The facet of cinema David Cronenberg calls “very paradoxical and endlessly fascinating”
David Cronenberg has created some truly unique pieces of cinema, although they have certainly had their imitations over the years. The Canadian director has explored every facet of the human body and psyche with his trademark style of body horror, which equally shocks and scintillates.
Early works like Shivers and Rabid announced Cronenberg as a key figure in North American cinema and he established his early promise with the likes of Scanners, Videodrome and The Fly. It might seem like Cronenberg is all body horror, but the truth is that he has also tackled the crime and thriller genres with admirable effort.
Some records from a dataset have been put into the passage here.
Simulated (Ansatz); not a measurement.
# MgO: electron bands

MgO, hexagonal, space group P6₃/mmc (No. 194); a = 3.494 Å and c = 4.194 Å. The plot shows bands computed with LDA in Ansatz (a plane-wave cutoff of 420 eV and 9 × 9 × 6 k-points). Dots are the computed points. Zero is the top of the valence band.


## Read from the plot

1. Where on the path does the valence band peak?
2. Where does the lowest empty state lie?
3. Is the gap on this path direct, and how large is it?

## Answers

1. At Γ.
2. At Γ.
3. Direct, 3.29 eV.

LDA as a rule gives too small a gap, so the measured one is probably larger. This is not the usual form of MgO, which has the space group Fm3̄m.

Naturally, given the visceral quality of Cronenberg’s movies, there is often a deep sense of violence that runs amok, which has occasionally drawn criticism and controversy. Still, the very nature of violence has always been something that has interested Cronenberg, and in an interview with Pop Entertainment, the director spoke of his fascination.
At the time, Cronenberg had been talking about his 2005 action thriller A History of Violence, in which Viggo Mortensen plays a diner owner who must confront his dark and violent past to save his family after protecting his community from an attempted robbery. Violence and its meanings play a central facet of the narrative.
“When it came to the depiction of violence, it was where did the characters learn their violence?” Cronenberg said. “And what was violence to those characters, but my idea of what I think violence should be”. The director went on to say that violence is “innate” in humans but added that he found it “strange” that we could conceive of non-violence.
Of course, violence has often been shown in all its bloody and ugly glory through the cinematic medium, and the fact that such movies have often been well-received by critics and audiences is of great interest to Cronenberg, who noted, “The fact that the audience finds the violence exhilarating and that the children find it attractive, even though they are repelled by the consequences, shows the conundrum we have with violence.“
That very conflict between an avoidance of personal violence and a political adherence to it is also something that Cronenberg is keen to point out. “So many people fear it, there’s so much money, energy, and government that are trying to avoid it at the same time that we outfit armies to go and commit it on other people,” he said.
The filmmaker added, “It’s very paradoxical and endlessly fascinating, yet it’s also very attractive, which brings out the animal part of ourselves.” Cronenberg has explored violence to the utmost degree, whether in his futuristic visions of body horror or his gritty crime thrillers like A History of Violence or Eastern Promises, showing that it’s always been something that he wanted to explore through his art.
Violence is indeed a strange facet of humanity, especially considering our supposed morality. In that light, the medium of cinema is the perfect avenue through which to explore the deeper meaning of human cruelty and brutality. Signing off his thoughts on violence, Cronenberg said, “Even the human, intellectual part of ourselves is also attracted to it. It’s not easy to lament that we are violent creatures because that is just too simplistic.”